The asset is not the COBOL. The asset is forty years of business decisions encoded in the COBOL — rate logic, eligibility, exceptions, the grandfather clauses nobody wrote down anywhere else. Extract those rules as first-class artifacts, each with provenance back to its source. Translating syntax from one language to another moves the medium and abandons the meaning; a million lines of Java nobody understands is not an improvement on a million lines of COBOL nobody understands. The test: point at any statement of system behavior and ask for the source paragraphs it derives from.
This tenet is where our own conviction runs deepest, so state the standard precisely: an extracted rule is an asset only if it carries provenance — the exact source paragraphs it derives from — and only if extracting it twice yields the same answer. Palm Ark holds both properties by construction. Whatever tooling you use must hold them too, or the rules inventory is just a second document that drifts.
tenet 04
Choose the R per application, not per estate.

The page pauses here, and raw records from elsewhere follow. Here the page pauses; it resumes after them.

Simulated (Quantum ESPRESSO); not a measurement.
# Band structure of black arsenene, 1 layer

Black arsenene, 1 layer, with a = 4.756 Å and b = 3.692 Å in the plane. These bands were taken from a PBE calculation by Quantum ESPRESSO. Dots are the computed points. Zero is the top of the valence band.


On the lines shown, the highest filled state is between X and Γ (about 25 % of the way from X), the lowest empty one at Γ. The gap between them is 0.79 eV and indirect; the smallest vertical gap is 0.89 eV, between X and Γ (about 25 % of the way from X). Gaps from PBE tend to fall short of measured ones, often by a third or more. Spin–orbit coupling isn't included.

“We are a refactor shop” is a vendor’s business model, not your strategy. A real portfolio disposition retires some applications, retains a few, rehosts the deadline-bound, replaces the commodity, and rewrites only what differentiates. One estate, several Rs, each earned by evidence from tenets 01–03. The test: if the disposition matrix assigns the same R to more than about 70 percent of the portfolio, someone chose the answer before reading the question.
Per-application disposition is also what keeps the estate governable mid-flight. When conditions change — a divestiture, a new regulation, a vendor’s product pivot — a portfolio of independent, evidence-backed decisions absorbs the change one application at a time. An estate-wide bet can only be doubled or abandoned.
tenet 05
Never big-bang.
No single date, ever. Move in cohorts, strangle the legacy interface by interface, and run old and new in parallel with reconciliation until the delta is zero — then run it a little longer. Parallel running feels like paying twice; it is the cheapest insurance in the industry, as every entry in our failure library demonstrates from the other side. The test: ask what happens on the day after cutover fails. If the answer involves the word “war room,” the plan is a big bang with extra steps.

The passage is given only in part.